PostgreSQL cluster creation doesn't work on a different namespace (than pgo)

Hello,

I’m following PostgreSQL installation guide: Install Percona Distribution for PostgreSQL on Kubernetes

It works as expected with default configuration on “pgo” namespace, but I’m unable to deploy to another namespace.

For background information: I tested PostgreSQL Operator version of 0.2.0 before this 1.0.0 on the same Kubernetes cluster.

Commands that I run on shell: commands - Pastebin.com
Operator configuration file (changed namespaces): operator conf - Pastebin.com
Cluster configuration file (changed namespace): cr conf - Pastebin.com
Operator logs: operator logs - Pastebin.com (kubectl logs postgres-operator-bcddf4647-pnsz5 operator -n possu2 -command)

So Operator logs are saying that there are some permissions missing, and operator is telling “version=0.2.0”, but how to fix this?

possu_gcp
Ok seems like instruction works just fine when there is a fresh Kubernetes cluster. This is deployed on GKE. The fact that pgbouncer is on “Pending” state is because, vCPU’s ran out…
So I think deployment fails on another Kubernetes cluster because of older version of Operator (0.2.0). Is this possible to upgrade? Or am I looking at the right direction?

1 Like

hi @katajistok ,

The documentation on how to update the operator you can find using the following link: Update Percona Distribution for PostgreSQL Operator

If you want to install several operators using one k8s cluster you need to set up the following operations in proper way.

E.g. operatorA will have:

namespace: "pgo-a"
pgo_operator_namespace: "pgo-a"

operatorB will have:

namespace: "pgo-b"
pgo_operator_namespace: "pgo-b"
1 Like

Thank you. I was able to deploy PostgreSQL on a fresh cluster just right your instruction says.
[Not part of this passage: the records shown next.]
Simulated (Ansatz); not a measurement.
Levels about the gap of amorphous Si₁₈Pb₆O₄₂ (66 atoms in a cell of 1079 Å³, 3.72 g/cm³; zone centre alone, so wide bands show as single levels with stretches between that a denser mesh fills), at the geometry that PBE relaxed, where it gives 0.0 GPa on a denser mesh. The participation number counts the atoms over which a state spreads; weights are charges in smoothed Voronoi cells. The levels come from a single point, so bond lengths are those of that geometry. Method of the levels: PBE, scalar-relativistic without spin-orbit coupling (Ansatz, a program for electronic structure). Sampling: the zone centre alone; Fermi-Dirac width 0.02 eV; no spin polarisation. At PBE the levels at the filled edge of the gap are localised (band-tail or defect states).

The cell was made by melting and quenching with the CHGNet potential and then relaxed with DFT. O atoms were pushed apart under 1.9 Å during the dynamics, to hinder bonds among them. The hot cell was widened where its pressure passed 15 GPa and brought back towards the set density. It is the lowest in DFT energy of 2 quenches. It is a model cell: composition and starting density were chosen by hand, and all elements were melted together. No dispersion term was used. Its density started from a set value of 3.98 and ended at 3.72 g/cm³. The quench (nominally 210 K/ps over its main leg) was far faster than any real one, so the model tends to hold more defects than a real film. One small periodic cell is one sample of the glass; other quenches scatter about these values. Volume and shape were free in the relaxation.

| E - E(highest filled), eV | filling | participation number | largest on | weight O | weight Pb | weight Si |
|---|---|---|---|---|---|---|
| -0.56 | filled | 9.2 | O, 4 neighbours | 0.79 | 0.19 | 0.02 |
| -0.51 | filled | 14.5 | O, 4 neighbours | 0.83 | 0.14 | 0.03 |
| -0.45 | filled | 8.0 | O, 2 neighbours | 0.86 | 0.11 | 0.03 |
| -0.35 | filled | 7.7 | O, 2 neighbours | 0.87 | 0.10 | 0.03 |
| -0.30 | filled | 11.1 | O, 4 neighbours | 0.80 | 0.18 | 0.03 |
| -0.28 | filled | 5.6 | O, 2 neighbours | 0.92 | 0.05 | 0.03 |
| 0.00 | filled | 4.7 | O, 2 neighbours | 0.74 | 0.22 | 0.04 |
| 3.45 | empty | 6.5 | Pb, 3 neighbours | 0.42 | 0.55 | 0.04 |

But I’m unable to upgrade/patch old Operator.

“kubectl describe pod cluster1-5b9f4c4645-58xpt” says:
Events:
Type Reason Age From Message


Normal Scheduled 10m default-scheduler Successfully assigned pgo/cluster1-5b9f4c4645-58xpt to fi-he-hdc-z1-g13-40
Normal SuccessfulAttachVolume 10m attachdetach-controller AttachVolume.Attach succeeded for volume “pvc-894ef55e-b4a9-4b61-b308-7ec4a6141802”
Normal Pulling 8m45s (x4 over 10m) kubelet Pulling image “percona/percona-postgresql-operator:v1.0.0-ppg13-postgres-ha”
Warning Failed 8m44s (x4 over 10m) kubelet Failed to pull image “percona/percona-postgresql-operator:v1.0.0-ppg13-postgres-ha”: rpc error: code = NotFound desc = failed to pull and unpack image “docker.io/percona/percona-postgresql-operator:v1.0.0-ppg13-postgres-ha”: failed to resolve reference “docker.io/percona/percona-postgresql-operator:v1.0.0-ppg13-postgres-ha”: docker.io/percona/percona-postgresql-operator:v1.0.0-ppg13-postgres-ha: not found
Warning Failed 8m44s (x4 over 10m) kubelet Error: ErrImagePull
Warning Failed 8m17s (x6 over 10m) kubelet Error: ImagePullBackOff
Normal BackOff 7s (x42 over 10m) kubelet Back-off pulling image “percona/percona-postgresql-operator:v1.0.0-ppg13-postgres-ha”
[root@dbaasjump002 deploy]# podman pull percona/percona-postgresql-operator:v1.0.0-ppg13-postgres-ha
:heavy_check_mark: docker.io/percona/percona-postgresql-operator:v1.0.0-ppg13-postgres-ha
Trying to pull docker.io/percona/percona-postgresql-operator:v1.0.0-ppg13-postgres-ha
manifest unknown: manifest unknown
Error: Error initializing source docker://percona/percona-postgresql-operator:v1.0.0-ppg13-postgres-ha: Error reading manifest v1.0.0-ppg13-postgres-ha in docker.io/percona/percona-postgresql-operator: manifest unknown: manifest unknown

1 Like

hi @katajistok,

It was doc issue and we have fixed it. The tag for docker images should be without ‘v’ prefix.

1 Like

Hi guys. Our Kubernetes cluster was re-installed. I was able to deploy PosgreSQL cluster on another namespace, but then I’m not able to deploy clusters to other namespaces. So it is a fresh k8s cluster. We are utilizing local storage with OpenEBS.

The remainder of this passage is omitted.